Wednesday, June 20, 2007

Marketing

De-cluttering your life leads to hidden treasures. Recently I decided to clean out one of the cabinets in my office. I surprisingly found my notes from Robert Schuller’s church leadership conference that I attended in January 1997. They had long been lost; buried in a file box of things.

The notes caught my attention. The top page was titled 7 Principles of Marketing. Our recent emphasis on creating a marketing strategy compelled me to read them. His basic theme was that if you are reaching out to people you have to communicate something that they need. He chose Positive Thinking as a marketing technique. He felt it was what people needed.

It worked. People have come to his Southern California church by the thousands to hear his ideas. Of course, those ideas of positive thinking were always tied to Jesus Christ and his teaching.
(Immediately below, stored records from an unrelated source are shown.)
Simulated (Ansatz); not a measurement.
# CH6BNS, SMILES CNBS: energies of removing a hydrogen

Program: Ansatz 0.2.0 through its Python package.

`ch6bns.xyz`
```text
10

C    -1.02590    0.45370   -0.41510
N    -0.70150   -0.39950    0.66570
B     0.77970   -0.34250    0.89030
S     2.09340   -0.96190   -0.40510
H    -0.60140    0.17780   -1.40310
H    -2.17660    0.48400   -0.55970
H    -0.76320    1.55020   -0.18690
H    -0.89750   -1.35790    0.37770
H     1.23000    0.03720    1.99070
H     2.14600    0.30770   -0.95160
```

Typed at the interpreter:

I attended this annual conference twice. Both times I left deeply impressed by Schuller’s passion to win people to Jesus. People who only know him or his ministry through television or writing do not really see his heart.

Positive thinking became his marketing tool to interest and to attract people. It served as a hook. The message has always been the Gospel of Jesus.

Here are the 7 principles of marketing he taught that day:

  1. Accessibility – People have to be able to get to you.
  1. Surplus Parking – We are a “car-cultured” society. Build more parking spaces than you will ever need. By doing so you insure that you do not surrender your leadership to a piece of property.
  1. Inventory – In retailing you have to have what people want to buy, not what you are interested in. “Learn to trade some of our narrow views to meet the spiritual hunger of those who need Christ.” What are we offering on Sunday morning that the unchurched of our community need? Address the problems of the unchurched.
  1. Service – Serve the people who come. The most important person is the layperson standing at the door.
  1. Visibility – Let people know who you are and what you are. They need to know you are “in business.”
  1. Strong Financial Base – Financial stability allows you to “do business.”
  1. Possibility Thinking Leadership – Church leadership needs to see the possibilities that exist and go after them without being deterred by negative voices that list all the reason why something is impossible.